Basis of subspace that consists of polynomials that are divisible by $x^2+x+\overline{1}$

Question

We consider $\mathbb{Z}_2=\{\overline{0}, \overline{1}\}$ and $\mathbb{Z}_2[x]$.

To show that there is no $n\in \mathbb{Z}_2$ with $n^2=n+\overline{1}$, do we do the following?

For $n\equiv 0$ we have $n+1\equiv 1\not\equiv n^2$

For $n\equiv 1$ we have $n+1\equiv 0\not\equiv n^2$

That means that there is no $n\in \mathbb{Z}_2$ such that $n^2=n+\overline{1}$, right?

This also means that $x^2+x+1\equiv x^2-x-1$ has no root in $\mathbb{Z}_2$, right?

We consider the subspace $U\subseteq \mathbb{Z}_2[x]$ that consists of polynomials that are divisible by $x^2+x+\overline{1}$. How can we find a basis of $U$ ? Could you give me a hint?

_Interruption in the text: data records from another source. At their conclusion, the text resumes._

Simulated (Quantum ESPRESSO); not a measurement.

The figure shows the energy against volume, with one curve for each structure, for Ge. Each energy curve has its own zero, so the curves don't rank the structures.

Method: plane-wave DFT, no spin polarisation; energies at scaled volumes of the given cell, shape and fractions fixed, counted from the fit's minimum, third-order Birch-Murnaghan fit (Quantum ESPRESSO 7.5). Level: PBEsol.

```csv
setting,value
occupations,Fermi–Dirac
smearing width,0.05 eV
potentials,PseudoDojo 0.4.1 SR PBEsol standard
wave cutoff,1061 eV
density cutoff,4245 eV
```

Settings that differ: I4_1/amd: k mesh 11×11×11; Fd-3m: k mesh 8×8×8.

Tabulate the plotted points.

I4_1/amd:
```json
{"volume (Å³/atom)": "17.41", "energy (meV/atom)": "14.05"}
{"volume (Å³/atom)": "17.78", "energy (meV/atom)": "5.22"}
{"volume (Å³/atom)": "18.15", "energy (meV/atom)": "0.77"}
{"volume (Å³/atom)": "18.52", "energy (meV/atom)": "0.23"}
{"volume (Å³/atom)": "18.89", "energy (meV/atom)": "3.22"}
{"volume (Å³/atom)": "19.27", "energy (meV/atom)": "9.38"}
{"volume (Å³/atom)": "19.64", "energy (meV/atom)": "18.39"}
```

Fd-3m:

We have that $U=\{p(x)\cdot (x^2+x+\overline{1})\}$, or not? But how can we find a basis with this information?

Answer 1

Yes, the space for which you want to find a basis is$$\{p(x)(x^2+x+1)\mid p(x)\in\mathbb{Z}_2[x]\}.$$So, a basis will be$$\{x^2+x+1,x(x^2+x+1),x^2(x^2+x+1),x^3(x^2+x+1),\dots\}$$

Answer 2

The polynomial $h(x)=x^2+x+1$ has no root in $\mathbb{Z}_2$ because $h(0)=1$ and $h(1)=1$. (Use overlines if you so prefer.)

The $\mathbb{Z}_2$-linear map $$ \varphi\colon\mathbb{Z}_2[x]\to U,\qquad \varphi(f)=fh $$ is bijective. So it transforms a basis in a basis. A basis of the domain is $\{1,x,x^2,\dotsc\}$.